Paddy Power and Betfair fined by the Commission for marketing breach

United Kingdom

On 25 May 2023, the Gambling Commission of Great Britain announced that it had sanctioned PPB Counterparty Services (trading as Paddy Power and Betfair) for sending promotional push notifications to the devices of self-excluded customers. PPB has been fined £490,000 for the breach of its gambling licence.

On 26 November 2021, PPB notified the Commission that, on 21 November 2021, it had accidentally sent a push notification to certain devices that were linked to gambling accounts held by individuals who had used tools to self-exclude from gambling activities on the basis that they felt they had trouble controlling their gambling. The notification sent by PPB included an offer for placing bets on an upcoming football match. No complaints were received by either the Commission or PPB from customers who had received the message.

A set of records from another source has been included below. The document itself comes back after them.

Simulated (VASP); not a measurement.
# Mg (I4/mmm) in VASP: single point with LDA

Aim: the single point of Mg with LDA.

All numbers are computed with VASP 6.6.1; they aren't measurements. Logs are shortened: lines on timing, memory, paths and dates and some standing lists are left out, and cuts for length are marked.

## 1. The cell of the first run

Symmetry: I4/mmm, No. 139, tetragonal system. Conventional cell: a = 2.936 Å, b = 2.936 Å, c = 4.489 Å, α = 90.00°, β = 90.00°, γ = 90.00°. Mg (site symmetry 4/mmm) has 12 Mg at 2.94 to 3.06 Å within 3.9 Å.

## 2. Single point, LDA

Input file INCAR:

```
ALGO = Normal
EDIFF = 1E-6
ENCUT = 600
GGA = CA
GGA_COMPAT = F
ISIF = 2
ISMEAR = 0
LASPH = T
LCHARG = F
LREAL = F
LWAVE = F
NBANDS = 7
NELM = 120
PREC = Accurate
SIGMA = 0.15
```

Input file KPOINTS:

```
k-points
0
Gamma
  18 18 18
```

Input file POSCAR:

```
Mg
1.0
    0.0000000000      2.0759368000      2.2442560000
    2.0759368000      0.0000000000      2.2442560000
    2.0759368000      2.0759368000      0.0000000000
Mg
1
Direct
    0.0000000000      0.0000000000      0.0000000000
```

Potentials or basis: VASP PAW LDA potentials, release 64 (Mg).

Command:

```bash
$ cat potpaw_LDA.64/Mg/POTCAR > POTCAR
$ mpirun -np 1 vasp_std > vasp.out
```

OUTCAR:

The Commission investigated the error and found that, as a result of sending the offer, PPB had failed to comply with paragraphs 2 and 3 of Social Responsibility Code Provision (SRCP) 3.5.3, and had therefore committed a breach of their gambling licence. SRCP 3.5.3 requires licensees to take all reasonable steps to prevent any marketing material being sent to a self-excluded customer and to take steps to remove the name and details of a self-excluded individual from any marketing databases within two days of receiving the self-exclusion notification.

As a result of the breach, the Commission imposed a financial penalty on PPB. However, this penalty was appealed by PPB to the First-Tier Tribunal. It is not clear on what grounds the appeal was made, but it may well have been because PPB regarded the proposed fine as excessive. In order to resolve the issue, the Commission and PPB agreed that they would end the appeal in exchange for PPB accepting a fine of £490,000. In addition, PPB agreed to obtain, at its own expense, an audit of its marketing processes by a third party.

Operators should take extra care to maintain and monitor their marketing lists to ensure that vulnerable customers who have made clear they do not want to gamble any more do not receive promotions or other communications. In this case, there was no suggestion that PPB had intentionally sent the marketing communications to self-excluded customers – rather the message was sent due to human error. Therefore, focusing on the processes and procedures in place for dealing with self-exclusions will help other operators avoid committing a similar breach of their licence.